We should now look forward. One of the great successes of Britain in the post-war era was its re-emergence as the great centre of finance. That was driven by the Eurodollar. It is rather ironic that the people who drove it forward were, in fact, Harold Wilson and Lord Cromer. They understood the prize to be won, grasped it and created what now is a major source of national wealth. It would be slightly ironic if this market-friendly Government were unable to moderate or prevent the FTT. It would be interesting to hear from the Minister how we are going to preserve our place as the leading financial centre of the world.

My Lords, a policy conceived in revenge, born under the enhanced co-operation procedure and nurtured on envy, is a sad and frightening prospect. The FTT is such a policy, and unfortunately it is alive and deadly, as our report states.

Our report savages the proposal for the FTT. We are by no means alone: a recent report by Oxera for Marex Spectron reckoned that the FTT would destroy more sources of revenue than it would create public funding: it will cost more than it receives. Deutsches Aktieninstitut is also heavily critical of the FTT. It says that,

“the burden of the FTT as proposed by the European Commission amounts to between 5.0 and 7.3 billion euros annually for private households and non-financial companies in Germany”.

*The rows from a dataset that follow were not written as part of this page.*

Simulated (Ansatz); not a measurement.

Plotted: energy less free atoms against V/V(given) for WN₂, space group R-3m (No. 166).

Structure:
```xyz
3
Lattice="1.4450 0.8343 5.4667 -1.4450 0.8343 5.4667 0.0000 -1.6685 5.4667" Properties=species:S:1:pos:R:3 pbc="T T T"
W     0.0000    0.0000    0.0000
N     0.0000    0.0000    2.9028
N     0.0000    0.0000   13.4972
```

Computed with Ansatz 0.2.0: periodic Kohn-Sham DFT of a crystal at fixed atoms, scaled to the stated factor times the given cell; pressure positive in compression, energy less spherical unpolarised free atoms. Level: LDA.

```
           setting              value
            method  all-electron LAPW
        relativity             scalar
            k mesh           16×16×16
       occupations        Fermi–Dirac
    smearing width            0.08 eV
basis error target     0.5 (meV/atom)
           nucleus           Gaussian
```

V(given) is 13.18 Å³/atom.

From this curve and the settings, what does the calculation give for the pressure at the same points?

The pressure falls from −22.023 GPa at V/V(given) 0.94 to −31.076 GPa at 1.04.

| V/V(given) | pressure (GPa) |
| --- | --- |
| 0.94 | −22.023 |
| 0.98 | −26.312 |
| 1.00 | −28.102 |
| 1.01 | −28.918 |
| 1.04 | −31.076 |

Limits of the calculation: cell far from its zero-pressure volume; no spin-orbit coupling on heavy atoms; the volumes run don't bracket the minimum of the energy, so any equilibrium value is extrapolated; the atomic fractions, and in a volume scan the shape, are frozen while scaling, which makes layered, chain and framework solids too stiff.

The Corporation of London has also been very critical and reckoned that the impact of the FTT would be higher for non-participating member states than for participating ones. We have to remember that the non-participating ones are in the majority. There will be further reports in the new year, and I have no doubt every one will be critical.

The attitude and behaviour of the Government has been commented on. It saddens me that my former department, the Treasury, has not improved its procedures. It was very slow to react in the first place. With hindsight, I remember we were not very quick in responding to ERM as we should have done. I thought lessons had been learnt. I have been on the committee since the first report was published, and I have noticed how almost offhand the correspondence has been. Since the change of Minister that has improved, and I ask my noble friend to make sure that that improvement continues, because it is vital that the Government listen to and work with the committee, rather than against us.

As for the Commission, there is not much left to say. I, too, sat open-mouthed at the evidence we took in Brussels from Mr Zourek. It was unbelievable, thoroughly unconvincing, almost unreal and not something I had ever expected to hear from the Commission.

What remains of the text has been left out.